Empirical Analysis of an Evolving Social Network

See allHide authors and affiliations

Science  06 Jan 2006:
Vol. 311, Issue 5757, pp. 88-90
DOI: 10.1126/science.1116869


Social networks evolve over time, driven by the shared activities and affiliations of their members, by similarity of individuals' attributes, and by the closure of short network cycles. We analyzed a dynamic social network comprising 43,553 students, faculty, and staff at a large university, in which interactions between individuals are inferred from time-stamped e-mail headers recorded over one academic year and are matched with affiliations and attributes. We found that network evolution is dominated by a combination of effects arising from network topology itself and the organizational structure in which the network is embedded. In the absence of global perturbations, average network properties appear to approach an equilibrium state, whereas individual properties are unstable.

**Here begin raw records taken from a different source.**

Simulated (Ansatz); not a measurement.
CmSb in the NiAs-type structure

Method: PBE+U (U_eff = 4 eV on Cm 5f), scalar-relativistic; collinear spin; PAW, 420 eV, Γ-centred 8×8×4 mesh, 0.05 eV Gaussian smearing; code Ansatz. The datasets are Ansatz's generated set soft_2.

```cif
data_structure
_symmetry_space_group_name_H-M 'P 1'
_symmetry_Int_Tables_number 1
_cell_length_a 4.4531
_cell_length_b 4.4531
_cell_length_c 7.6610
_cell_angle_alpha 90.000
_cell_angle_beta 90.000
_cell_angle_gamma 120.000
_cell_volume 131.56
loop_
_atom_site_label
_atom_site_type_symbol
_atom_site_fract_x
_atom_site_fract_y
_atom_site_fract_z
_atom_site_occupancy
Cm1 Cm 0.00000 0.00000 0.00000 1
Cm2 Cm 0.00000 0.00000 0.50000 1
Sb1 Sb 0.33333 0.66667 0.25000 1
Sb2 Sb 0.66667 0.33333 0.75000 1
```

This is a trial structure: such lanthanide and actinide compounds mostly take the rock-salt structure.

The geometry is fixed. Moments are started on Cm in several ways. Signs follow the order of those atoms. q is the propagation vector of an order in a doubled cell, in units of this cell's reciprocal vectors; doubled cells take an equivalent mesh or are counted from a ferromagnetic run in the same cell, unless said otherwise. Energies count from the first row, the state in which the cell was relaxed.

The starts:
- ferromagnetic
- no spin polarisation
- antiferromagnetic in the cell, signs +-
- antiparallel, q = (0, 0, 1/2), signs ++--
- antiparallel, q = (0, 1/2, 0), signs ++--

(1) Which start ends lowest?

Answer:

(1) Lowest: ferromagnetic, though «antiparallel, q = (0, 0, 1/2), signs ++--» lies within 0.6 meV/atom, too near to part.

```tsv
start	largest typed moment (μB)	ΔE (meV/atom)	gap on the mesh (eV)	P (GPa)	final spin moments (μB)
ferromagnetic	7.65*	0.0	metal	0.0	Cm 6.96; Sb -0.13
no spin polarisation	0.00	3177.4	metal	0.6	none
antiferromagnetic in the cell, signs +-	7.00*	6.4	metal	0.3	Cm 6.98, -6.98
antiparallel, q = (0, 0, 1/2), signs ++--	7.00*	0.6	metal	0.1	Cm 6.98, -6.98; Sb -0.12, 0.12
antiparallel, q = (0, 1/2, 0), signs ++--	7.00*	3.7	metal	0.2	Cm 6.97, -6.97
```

Social networks have attracted great interest in recent years, largely because of their likely relevance to various social processes, such as information processing (1), distributed search (2), and diffusion of social influence (3). For many years, however, social scientists have also been interested in social networks as dynamic processes in themselves (4): Over time, individuals create and deactivate social ties, thereby altering the structure of the networks in which they participate. Social network formation is a complex process in which many individuals simultaneously attempt to satisfy their goals under multiple, possibly conflicting, constraints. For example, individuals often interact with others similar to themselves—a tendency known as homophily (5, 6)—and attempt to avoid conflicting relationships (7, 8) while exploiting cross-cutting circles of acquaintances (9). However, the realization of these intentions is subject to spatial and social proximity of available others (9, 10). In circumstances where individuals may benefit from cooperative relationships, they may emphasize embedded ties—those belonging to locally dense clusters (11). For example, they may choose new acquaintances who are friends of friends—a process known as triadic closure (12). They may, however, also seek access to novel information and resources and hence benefit from access to bridges (13)—connections outside their circle of acquaintances—or by spanning structural holes (14) precisely between others who do not know one another. Finally, social ties may dissolve for various reasons, such as when they are not supported by other relations (15), or else conflict with them (16).

To what extent each of these individually plausible mechanisms manifests itself in various social and organizational contexts is largely an empirical matter, requiring longitudinal (i.e., collected over time) network data (4) combined with information about individuals' attributes and group affiliations (6, 10, 17). Yet longitudinal network data are rare, and the best known examples are for small groups (4, 18). Recent studies of much larger networks, by contrast, have tended to focus on cross-sectional (i.e., static) analysis (19, 20), or they have emphasized either the interactions between individuals (21, 22) or their group affiliations (17), but not both.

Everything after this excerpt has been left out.